Developer: Sparkin' Apps LTD

Price: $0.99
Version Reviewed: 1.03
Device Reviewed On: iPhone 3GS

Graphics / Sound Rating: starstarstarblankstarblankstar
Game Controls Rating: starstarstarhalfstarblankstar
Gameplay Rating: starstarstarblankstarblankstar
Replay Value Rating: starstarstarblankstarblankstar

Overall Rating: starstarstarblankstarblankstar

The name Monster Warrior may be a bit misleading. What sounds like a game in which players take on the role of a gallant armored hero struggling in battle against demonic denizens is actually a game where players use their fingers to slice through cute little monsters flying around on the screen. The game has it's small charms, but generally it is very derivative and lacks some polish that would help it stand up better against similar games.

Monster Warrior works in much the same way as the popular Fruit Ninja game. Monsters randomly fly across the screen and players use their fingers to trace a line on the monsters the screen that will chop them in half. There is a nebulous plot to the game that involves some fluffy bunnies escaping from a witches lair, but it is unclear how this really relates to the gameplay other than having bunnies appear in some of the game modes which players must avoid cutting.

The game has several modes, including a survival mode where players must slice all of the monsters while avoiding bunnies, and a freestyle mode has players slicing as many monsters as they can in a timed game. The gameplay is almost identical to the aforementioned slicing game, but there are some subtle differences. Some of the monsters are lobbed up from the bottom of the screen, while other flying monsters might swoop down from the top of the screen making things a little more interesting.

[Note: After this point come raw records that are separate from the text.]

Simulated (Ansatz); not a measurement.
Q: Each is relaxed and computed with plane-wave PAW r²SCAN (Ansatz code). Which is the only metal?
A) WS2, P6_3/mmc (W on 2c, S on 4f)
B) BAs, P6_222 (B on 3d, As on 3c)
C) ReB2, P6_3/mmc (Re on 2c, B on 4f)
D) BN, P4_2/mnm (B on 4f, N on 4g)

The visuals in Monster Warrior are passable and they give the game a welcomed whimsical tone. The most disappointing thing about the visuals is the way the monsters split when they are sliced. Other slice and dice games take care to make their models split along the lines traced by the player's fingers. In Monster Warrior, however, it seems as though the monster models have been pre-split and will always split along the same predetermined lines no matter how they players traced line passes through them.

Monster Warrior isn't a groundbreaking game by any means. It does justice to the slice and dice style of its genre, but there are a few things it could be doing better to stack up more favorably against the competition. That said, players looking for a spooky slicing game to help them get into the Halloween spirit may like this one.